The city grew from the lake-island Tenochtitlan over the lakebeds during the colonial period. You can tell when the city once again reaches the edges of the lake where pre-existing indigenous settlements existed by the names of the old villages; Iztapalapa, Coyoacan, Tlalnepantla, Azcapotzalco. Iztapalapa could never be in the Mexico’s Benito Juarez district, because that was all lake before the conquistadores came.
It is not strange to find an ancient colonial church and square with a kiosk surrounded by the megalopolis in the city’s periphery. One of the most famous is the convent of San Francis Xavier on the municipal square of Tepotzotlán. For the indigenous stonecutters, used to working with stone tools on hard, volcanic rock, the use of metal tools after the Spanish conquest was a revelation. It made cutting stone seem like cutting butter. This exuberance and ease seems present in the baroque curls of Tepotzotlan’s churrigeresque façade.
The basic structure of a village or neighborhood is market, church, square and municipal buildings. You can tell the difference between the new municipalities which were founded on uninhabited former lakebed such as Ciudad Nezahualcoyotl and Valle de Chalco precisely because the municipal buildings and square are not accompanied by a church.
One of the main characteristics of colonial construction is the fortress-like appearance of the buildings, each one made to withstand a siege. And somehow there seems to be some strange continuity in this. Though one may see a garden in front of a house in a 20th century, suburban, upper-middle class neighborhood, neither in colonial parts of the city or in the self-built housing in the periphery will you see a garden in front of a house. If Mexican building-style has a constant it is the façade built up against the sidewalk.
About 60% of construction in Mexico is informal or irregular, meaning that some regulation has been broken. Of these a significant portion are the self-built houses of the colonias of the periphery. These houses can take all kinds of shapes, from shack to castle. Inevitably they are perpetually under construction with iron rebar sticking out from the roof to form the basis of new construction. Often empty plastic bottles are put on the end of the rebar, supposedly to stop lighting from striking them.
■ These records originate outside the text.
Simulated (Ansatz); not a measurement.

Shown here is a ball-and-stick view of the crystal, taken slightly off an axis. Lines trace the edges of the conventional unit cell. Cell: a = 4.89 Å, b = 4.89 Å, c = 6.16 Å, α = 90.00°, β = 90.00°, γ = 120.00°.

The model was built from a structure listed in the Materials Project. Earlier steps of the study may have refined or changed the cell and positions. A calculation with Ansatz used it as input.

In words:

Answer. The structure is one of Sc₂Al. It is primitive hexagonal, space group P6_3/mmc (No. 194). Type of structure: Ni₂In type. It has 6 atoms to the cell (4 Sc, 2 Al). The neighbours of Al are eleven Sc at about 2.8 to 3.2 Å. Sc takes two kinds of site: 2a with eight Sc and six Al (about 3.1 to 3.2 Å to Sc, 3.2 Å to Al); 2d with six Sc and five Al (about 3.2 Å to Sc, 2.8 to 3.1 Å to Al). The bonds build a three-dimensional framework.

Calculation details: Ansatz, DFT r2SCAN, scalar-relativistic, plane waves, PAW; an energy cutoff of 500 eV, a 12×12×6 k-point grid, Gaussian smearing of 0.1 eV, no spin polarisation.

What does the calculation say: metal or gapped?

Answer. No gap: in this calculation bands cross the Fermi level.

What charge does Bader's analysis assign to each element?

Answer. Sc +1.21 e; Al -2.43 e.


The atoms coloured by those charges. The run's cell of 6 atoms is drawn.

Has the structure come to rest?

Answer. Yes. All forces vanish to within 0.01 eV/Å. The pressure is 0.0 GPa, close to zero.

The cumulative effect of all this half-built individualism, especially with lackluster public works, dirt roads, broken drainage pipes, spider webs of electricity cables, broken sidewalks and so on, is a chaos. The fact that the cinder-blocks used for construction are porous and expensive to paint does not help the appearance of these neighborhoods.
These houses grow from tents and shacks, to large cement and brick structures up to four stories high over the course of twenty to thirty years, housing large extended families. The cornerstones of irregular building are the water tank and the septic tank making independent living possible, since trucks with water fill the former. Hopefully someday in the future a water capture system will also be part of this array.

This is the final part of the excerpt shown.